Air Engineering Metal Trades Council & Affiliated Unions v. Aro, Inc.

307 F. Supp. 934 | E.D. Tenn. | 1969

MEMORANDUM OPINION AND ORDER

NEESE, District Judge.

This is an action to enforce a collective bargaining agreement. 29 U.S.C. § 185. The plaintiff seeks a judgment on the pleadings. Rule 12(c), Federal Rules of Civil Procedure. The well-pleaded material allegations of the defendant’s pleading are taken as true. National Metropolitan Bank v. United States (1945), 323 U.S. 454, 456-457, 65 S.Ct. 354, 89 L.Ed. 383, 388 (headnote 4).

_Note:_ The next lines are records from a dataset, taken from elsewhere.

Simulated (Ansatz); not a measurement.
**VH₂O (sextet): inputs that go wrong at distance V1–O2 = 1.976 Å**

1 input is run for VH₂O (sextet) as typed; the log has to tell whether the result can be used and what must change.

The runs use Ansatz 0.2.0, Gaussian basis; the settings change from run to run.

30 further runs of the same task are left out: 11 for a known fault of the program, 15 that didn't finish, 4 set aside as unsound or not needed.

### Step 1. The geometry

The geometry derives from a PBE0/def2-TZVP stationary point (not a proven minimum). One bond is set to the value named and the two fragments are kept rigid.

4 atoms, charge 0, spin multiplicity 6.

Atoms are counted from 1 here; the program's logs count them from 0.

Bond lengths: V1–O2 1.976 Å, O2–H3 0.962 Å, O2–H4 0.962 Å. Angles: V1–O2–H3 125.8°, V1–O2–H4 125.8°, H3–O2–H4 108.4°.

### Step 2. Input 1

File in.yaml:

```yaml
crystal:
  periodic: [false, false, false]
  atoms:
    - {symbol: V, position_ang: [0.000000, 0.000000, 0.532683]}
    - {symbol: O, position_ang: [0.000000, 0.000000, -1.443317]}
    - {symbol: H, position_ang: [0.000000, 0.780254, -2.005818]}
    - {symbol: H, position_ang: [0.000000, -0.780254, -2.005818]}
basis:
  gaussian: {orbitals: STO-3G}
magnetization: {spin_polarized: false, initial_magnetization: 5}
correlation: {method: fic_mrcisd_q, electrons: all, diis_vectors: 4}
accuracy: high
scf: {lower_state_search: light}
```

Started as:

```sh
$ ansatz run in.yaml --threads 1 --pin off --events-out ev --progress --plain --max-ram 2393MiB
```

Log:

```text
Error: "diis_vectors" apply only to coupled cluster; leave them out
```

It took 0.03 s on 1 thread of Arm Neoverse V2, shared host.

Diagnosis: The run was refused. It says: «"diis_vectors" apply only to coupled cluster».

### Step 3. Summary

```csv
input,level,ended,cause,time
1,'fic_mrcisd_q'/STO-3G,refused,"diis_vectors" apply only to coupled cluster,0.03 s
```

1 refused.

At issue is whether the defendant violated ammendum no. 24 to the collective bargaining agreement of the parties, by not assigning its instrument-technicians to work on the equipment and systems of North American Rockwell Company in *935a certain control room. This controversy became the subject of a grievance. The defendant agrees in its answer that this grievance was processed properly through the first three steps of the grievance procedure, the defendant having waived the first two steps thereof and having denied it on the merits in the third. The defendant’s answer admits further that the plaintiff notified the defendant of its desire to submit the grievance to arbitration, and that the defendant refused on March 19, 1969 to thus arbitrate.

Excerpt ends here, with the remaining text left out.